King always said, accurately, that his interview secret was to ask a simple question, then sit back and listen to the answer. He wanted the spotlight to shine on the guest, he said, and he followed that plan so well and for so long that he ended up becoming a star himself.

With a raspy voice that never completely lost its Brooklyn roots, thick glasses and a signature pair of suspenders, King was embedded so deeply in popular culture that he guest-starred as himself in more than 60 movie and TV productions. Five different Saturday Night Live performers impersonated him.

The real-life King, who started as a disc jockey on a small Miami radio station in 1957, didn’t get to that stature overnight. He only became a national institution after CNN hired him in 1995 for the evening talk show Larry King Live, which would run for two decades.

But he’d been laying the groundwork for years. The reason a handful of interviewers rise above the large interview pack is that they can secure the guests everybody else wants. Larry King methodically made his way to the front of that pack.

He did it by the simple trick of making guests feel comfortable. His questions would not be veiled accusations. They would not be implicit demands that the guests explain themselves or justify some action. They would not place the guest on the defensive. The guest would not become a target.

It was not “gotcha” journalism. It was a cordial conversation during which the guest could decide how much or how little he or she wanted to say. It wasn’t that King never followed up or pressed. His interviews just stopped short of arguments.

This made him an inviting host. It also got him labeled the master of softballs, providing guests a forum to slip around troubling or awkward matters for which they should be called to account.

While King rejected the softball label, he acknowledged some of its premise. He famously said he did as little interview preparation as possible, preferring to get information as the interview went along, and he allowed that Larry King Live was more “infotainment” than straight journalism.

Whatever his intentions and motives, it landed him presidents and entertainers like Prince who almost never talked to anybody. After O.J. Simpson was acquitted of murder, his first interview went to Larry King.

If King didn’t wring confessions out of his guests, his fondness for seeming non sequiturs often elicited fun facts. Who’s your favorite baseball player, what’s your favorite breed of dog, how do you feel about aliens.

That seeming stream of consciousness was also the tack he took with a newspaper column he wrote for USA Today, and he made no apologies for roaming all over the map with either his own comments or his questions. That, he said, is how conversation works. If he found himself having lunch with George W. Bush or Mario Cuomo, those are the kinds of things he’d talk about.

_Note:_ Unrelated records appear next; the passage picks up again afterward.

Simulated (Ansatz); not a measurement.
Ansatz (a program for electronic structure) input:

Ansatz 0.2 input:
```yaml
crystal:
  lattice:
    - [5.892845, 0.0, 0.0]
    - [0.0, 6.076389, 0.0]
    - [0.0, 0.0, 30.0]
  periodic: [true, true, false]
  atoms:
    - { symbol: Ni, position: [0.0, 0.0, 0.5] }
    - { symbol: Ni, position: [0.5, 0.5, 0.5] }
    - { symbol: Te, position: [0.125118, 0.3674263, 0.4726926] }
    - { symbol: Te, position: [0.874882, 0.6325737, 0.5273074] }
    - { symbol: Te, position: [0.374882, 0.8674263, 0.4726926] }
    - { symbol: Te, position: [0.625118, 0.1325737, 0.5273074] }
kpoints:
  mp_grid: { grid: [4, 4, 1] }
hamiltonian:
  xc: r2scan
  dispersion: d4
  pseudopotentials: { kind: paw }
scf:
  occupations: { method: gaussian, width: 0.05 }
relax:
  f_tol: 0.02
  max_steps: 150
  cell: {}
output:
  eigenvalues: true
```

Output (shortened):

Let someone else drill down into corporate tax incentive policy. King wanted to get a sense of the person to whom he was talking, whether that person was the boss of a television network or a civilian midnight radio phone caller from Pocatello.

He talked about himself in similarly random ways that collectively left an intriguing trail. Starting points might include his eight marriages, which put him in a league with Jerry Lee Lewis, Zsa Zsa Gabor, Elizabeth Taylor, Artie Shaw and Henry VIII.

Whatever his personal odyssey, Larry King the interviewer worked from an optimistic and rather uplifting premise: that there was something interesting about everybody. The interviewer’s job is to poke around and find it.

King was hardly the first or only host who treated interviews more as a chat than an inquisition. That’s why Howard Stern is a good interviewer. Or the late Don Imus.

The interesting part of interviewing, King said, was not the talking. It was the listening. Cliched, simplistic, quaint and folksy as that might sound, he was onto something that is not universally appreciated or practiced in the interview game.

There are worse legacies to leave behind than civil conversation.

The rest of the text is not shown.